Our Theatre and Performance MA programme encourages you to explore your own ideas in depth and build a body of original, thought-provoking work. A key benefit of the programme is its flexibility: across compulsory and optional modules, you can develop your interests in both theoretical and practical projects to advance your career.
We balance rigorous theoretical and historical exploration with experimental performance practice. You will work with our internationally respected academic staff and attend lectures, workshops, and mentoring sessions with visiting artists throughout your studies, building your professional network in the process. In recent years our MA has hosted a wide range of high-profile artists, including Stacy Makishi, Peggy Shaw and Manuel Vason among others.
You will also see the latest in contemporary theatre, from warehouse raves to productions at international institutions like the Old Vic.
If you want to develop your experience in the cultural industries, the Department can offer you a placement at one of our partner organisations.
You will be an important part of academic life in the Department: our postgraduate students' work directly benefits from, and contributes to, our world-class scholarly and artistic reputation.
Structure
- Four assessed modules
- A 12,000-15,000-word dissertation or practice-based dissertation
DRA7011: Culture, Ethics, Politics
This module explores urgent socio-political and aesthetic issues in contemporary theatre and performance through a focus on material and cultural conditions of production and reception. Drawing on London’s rich performance resources but also looking globally, it examines what is urgent in contemporary theatre and performance and how theatre and performance scholarship can help us understand contemporary cultures and cultural debates. You will explore a range of issues related to, for example, decolonisation, ethics, bodies, gender, sexuality, finance, spaces, institutions, labour, feelings, and spectatorship. You will consider issues of social power, representation, and social change.
DRA7012: Body, Action, Documentation
This module explores approaches to making performance which centre on the politics of the body in performance. Through weekly workshops, the group will be introduced to a range of performance-making techniques, and will be encouraged to devise their own methodologies for creating performance languages. The module will draw on methodologies from live art and experimental performance, using improvisation, action and task-based performance, autobiographical approaches, and score making to develop creative and critical strategies for exploring bodies, identity, and politics.

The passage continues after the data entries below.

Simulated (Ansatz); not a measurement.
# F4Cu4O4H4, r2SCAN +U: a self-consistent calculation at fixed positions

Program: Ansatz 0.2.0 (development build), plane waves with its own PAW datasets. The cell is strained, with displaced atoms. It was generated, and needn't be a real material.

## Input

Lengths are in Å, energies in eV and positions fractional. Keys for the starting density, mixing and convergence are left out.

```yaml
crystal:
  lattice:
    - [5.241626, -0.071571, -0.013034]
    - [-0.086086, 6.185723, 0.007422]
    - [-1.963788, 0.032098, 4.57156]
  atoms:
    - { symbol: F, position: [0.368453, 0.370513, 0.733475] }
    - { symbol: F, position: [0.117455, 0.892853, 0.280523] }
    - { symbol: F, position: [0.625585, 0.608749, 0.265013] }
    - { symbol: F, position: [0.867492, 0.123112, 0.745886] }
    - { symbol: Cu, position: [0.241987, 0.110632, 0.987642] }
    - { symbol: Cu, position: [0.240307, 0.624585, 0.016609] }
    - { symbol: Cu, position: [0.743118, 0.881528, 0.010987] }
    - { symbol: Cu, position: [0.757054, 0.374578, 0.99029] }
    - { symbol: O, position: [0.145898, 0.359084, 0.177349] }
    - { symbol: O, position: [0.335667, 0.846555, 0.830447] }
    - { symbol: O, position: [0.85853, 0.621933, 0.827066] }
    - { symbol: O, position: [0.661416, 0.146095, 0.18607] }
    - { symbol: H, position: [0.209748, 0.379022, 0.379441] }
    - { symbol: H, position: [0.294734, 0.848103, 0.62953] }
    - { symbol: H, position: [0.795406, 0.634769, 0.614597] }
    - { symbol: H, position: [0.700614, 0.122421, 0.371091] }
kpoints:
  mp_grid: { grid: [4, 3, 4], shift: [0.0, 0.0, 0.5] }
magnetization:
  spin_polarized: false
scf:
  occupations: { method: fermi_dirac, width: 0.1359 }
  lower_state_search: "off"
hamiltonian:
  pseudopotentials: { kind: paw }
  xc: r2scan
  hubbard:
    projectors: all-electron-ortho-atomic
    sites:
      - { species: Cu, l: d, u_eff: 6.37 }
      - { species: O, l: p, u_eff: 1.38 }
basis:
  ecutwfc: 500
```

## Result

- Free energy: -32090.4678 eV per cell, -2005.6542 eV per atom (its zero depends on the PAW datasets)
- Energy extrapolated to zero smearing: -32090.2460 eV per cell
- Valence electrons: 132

DRA7013: Performance, Activism, Social Justice
This module explores how performance contributes to social justice, especially through activism. It examines: activist movements, such as Black Lives Matter, Extinction Rebellion, and activism for indigenous rights; activist practices and actions, spanning pacifism and violence, and including occupations, events like carnivals, and performances such as verbatim theatre; and intersecting theories of activism, social justice, and performance, such as Boal’s Poetics of the Oppressed, Judith Butler’s theory of assembly, and Christina Sharpe’s theory of the wake, drawing on wider literatures in, for example, critical race theory, environmental humanities, queer theory, law, and disability rights.
This module explores through practice the relation between text, self, and performance, in order to investigate critically the way performance may articulate individual experience, to invoke or confirm aspects of collective identity, and to complicate the assumed relations between performances and texts. Through weekly practical workshops and contextual research, you will explore forms, methodologies and topics including (for example): writing for solo performance, live art, verbatim and documentary theatre, improvisation, protest performance, and oral histories.